It is a week ago now, and sometimes it is good to let impressions sink in and get processed a bit before writing about an event like the SiCS Multicore Days. Overall, the event was serious fun, and I found the speakers very insightful and the panel discussion and audience questions added even more information.
What was quite striking this year was the greater difference of opinion between the speakers. I guess that in 2007, most of the discussion was on the level of “ouch, here comes multicore and what are we going to do about it”. This year, we got a bit deeper and with one more year of experience and massive research work, the collective world of multicore have made some progress and gained insights. And that’s when the differences start to show up; the fact that we have differences of opinion tells us that we are starting to dig into details and turning up different answers due to different viewpoints and user experiences.
So where were the differences this time?
- Heterogeneous vs homogeneous cores (on a single chip). Kunle Olukotun clearly supported the heterogeneous style (which is what you with Sun’s Niagara that he designed the basis for). Erik Hagersten was more interested in the difference between thin and fat cores of the same basic ISA, and Anant Agarwal was strongly in favor of completely homogeneous systems (which is what they build at Tilera). In my biased view, I think the argument for heterogeneous in pure energy efficiency is always going to prevail. See some of my previous blog posts on this topic, for some background:
- Domain-specific vs general-purpose programming languages. The same sides here, with Kunle advocating domain-specific languages, and Anant and David Padua more in the general-purpose camp. I like domain-specific better, it seems to rhyme more with what I see people actually doing today to increase programming productivity overall.

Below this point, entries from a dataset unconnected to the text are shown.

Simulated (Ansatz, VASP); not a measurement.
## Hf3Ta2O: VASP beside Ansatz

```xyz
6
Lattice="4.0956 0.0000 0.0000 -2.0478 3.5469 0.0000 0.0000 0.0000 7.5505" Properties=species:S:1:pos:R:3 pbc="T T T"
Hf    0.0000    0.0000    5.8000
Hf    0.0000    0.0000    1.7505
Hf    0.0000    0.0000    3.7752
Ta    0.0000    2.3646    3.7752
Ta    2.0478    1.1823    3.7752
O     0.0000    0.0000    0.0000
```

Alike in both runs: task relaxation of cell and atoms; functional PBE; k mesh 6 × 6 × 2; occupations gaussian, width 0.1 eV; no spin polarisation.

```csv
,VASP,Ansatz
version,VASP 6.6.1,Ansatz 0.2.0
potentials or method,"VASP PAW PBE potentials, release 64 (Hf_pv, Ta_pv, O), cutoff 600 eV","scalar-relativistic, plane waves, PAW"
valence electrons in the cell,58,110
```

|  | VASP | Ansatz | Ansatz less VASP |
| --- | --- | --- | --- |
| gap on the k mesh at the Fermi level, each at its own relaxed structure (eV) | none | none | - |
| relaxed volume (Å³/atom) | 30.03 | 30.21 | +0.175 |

- Memory bottleneck or not? The most interesting discussion came when memory bandwidth and cache sizes were discussed. One quite common school of thought over the past few years teach that caches per core will shrink, and bandwidth to get data into and out of a chip is going to be a severe restriction on what can be done. Not all in the panel agreed with this, there was the idea (mostly from Kunle) that in some way the massive bandwidths and low latencies achievable within a chip (compared to between chip in a classic discrete-processors multiprocessor) could make this less of a problem. Personally, I think this is going to be some kind of problem, but maybe not as much as passing data around faster might reduce the need to store it temporarily. Despite the need for more bandwidth, nobody really agreed with Erik’s thought that maybe it makes sense to build chips that do not max out on the number of cores they contain, but rather try to balance core count with achievable IO bandwidth. That idea has some merit.
- Core counts. Moore’s law tells us there are going to be thousands of cores on a chip fairly soon… but if we do not manage to make good use of them, maybe the growth in core counts will slow soon. Putting four or six or eight cores into a general-purpose system makes sense today, but more than that might turn out to be a waste for the vast majority of users that do not have problems to solve and programs to run that can make of more than that. In the same sense, maybe it is better with slightly fewer more powerful cores than a maximum amount of minimalistic cores, considering the state of software available today. So it sounds like a fairly divergent future here.
- Shared memory or local memories? Most of the seemed to be in the camp proposing that shared memory is too convenient not to have, even when it really is bad for you. Several bad jokes comparing shared memory to alcohol, and the moderator of the panel suggesting that a good way to avoid the hangover of shared memory is to stay drunk… whatever that means in practice.
Somethings were generally agreed upon, though.
- Programming is an issue, shared-memory or local-memory or whatever. the idea for the solution varied, however, as discussed above.
- Cores will still be plentiful and that operating-systems focusing on sharing time on a single very valuable core is an idea of the past. The keyword for the future is spatial sharing and reducing the overhead of management (I have some previous blog posts on this topic, especially on the subject of IMA and real-time control when cores are free).
- Virtualization and isolating partitions of a multicore chip from each are necessary mechanisms. Running multiple different operating systems on a single chip will be quite normal, probably under the control of some global hypervisor.
Any comments on this from my small audience? I think the topics under discussion are quite fascinating and the kind of issues on which the success of major chip design projects will be decided. A good architecture with a good programming model has a great chance of success (as long as it looks like a continuation of something existing :)).